Where Ritter really boosted his singing cowboy credentials was through records. In 1942, he recorded “(I Got Spurs That) Jingle Jangle Jingle” and “Goodbye My Little Darling” for Capitol Records a month after that label’s founding. In 1944, he scored a No. 1 country hit, “I’m Wastin’ My Tears On You.” Others followed, including “Deck of Cards,” “Boll Weevil,” “Streets of Laredo,” and “Blood in the Saddle.” Eight years later, his song “Ballad of High Noon (Do Not Forsake Me)” opened the film High Noon and earned Ritter an Oscar for Best Original Song. His last hit was his spoken word tribute to deceased country music stars, “(I Dreamed Of A) Hillbilly Heaven.”

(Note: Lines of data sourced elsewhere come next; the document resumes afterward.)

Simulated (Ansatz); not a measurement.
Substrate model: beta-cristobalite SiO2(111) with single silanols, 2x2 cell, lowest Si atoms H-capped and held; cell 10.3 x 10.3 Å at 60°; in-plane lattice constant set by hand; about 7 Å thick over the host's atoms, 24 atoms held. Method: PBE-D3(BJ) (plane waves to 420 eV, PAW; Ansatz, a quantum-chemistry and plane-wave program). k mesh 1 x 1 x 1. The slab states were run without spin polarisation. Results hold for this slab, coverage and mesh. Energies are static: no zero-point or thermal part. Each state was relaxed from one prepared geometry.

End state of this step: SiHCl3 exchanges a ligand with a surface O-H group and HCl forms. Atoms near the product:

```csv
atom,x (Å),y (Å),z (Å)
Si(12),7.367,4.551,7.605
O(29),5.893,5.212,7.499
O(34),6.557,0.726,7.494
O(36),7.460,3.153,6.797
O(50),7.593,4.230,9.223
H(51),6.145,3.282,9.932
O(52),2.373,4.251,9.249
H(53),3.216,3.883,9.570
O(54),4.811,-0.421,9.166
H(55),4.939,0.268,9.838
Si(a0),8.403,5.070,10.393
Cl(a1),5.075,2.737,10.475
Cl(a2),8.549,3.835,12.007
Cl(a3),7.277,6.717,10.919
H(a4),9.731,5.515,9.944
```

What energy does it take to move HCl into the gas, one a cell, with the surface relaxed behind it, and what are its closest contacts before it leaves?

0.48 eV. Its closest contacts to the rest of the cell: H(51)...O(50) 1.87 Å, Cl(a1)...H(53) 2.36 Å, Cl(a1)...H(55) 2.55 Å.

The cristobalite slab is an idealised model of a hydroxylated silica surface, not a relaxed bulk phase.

As for television, Ritter was an early adapter of the new medium. In 1953, he joined the cast of Town Hall Party, a pioneering live TV broadcast showcasing country musicians from Southern California in the tradition of radio’s Grand Ole Opry. Later, he also hosted Ranch Party, a nationally syndicated spinoff of Town Hall Party, and NBC-TV’s Five Star Jubilee.

Done with movies and TV, Ritter moved from Southern California to Nashville, where he went to work at WSM radio and joined the cast of the Grand Ole Opry. He was the fifth person inducted into the Country Music Hall of Fame and presided over the Country Music Association. Hollywood, however, rubbed off on his family, with younger son John Ritter becoming even more famous than his father as an actor and comedian, largely through his role as Jack Tripper in the hit television series Three’s Company. Ritter’s grandsons Jason, Tyler, and Noah Lee are also actors. Granddaughter Carly Ritter, on the other hand, took to music, becoming a Scottish folk and country singer.

Ritter died 50 years ago on Jan. 2, 1974, but his legacy continues to be celebrated at the museum near his birthplace, largely through the efforts of Smith and Ritter’s late son John. Smith remembers her famous cousin’s visits at their grandmother’s when she was a little girl, and later when he performed concerts in Houston. “He had a dry wit, he was very kind, and did not think of himself as a star,” she says. “I don’t think he took himself seriously.”

The singing cowboy of stage, screen, jukeboxes, and the airwaves was simply the best Tex there ever was.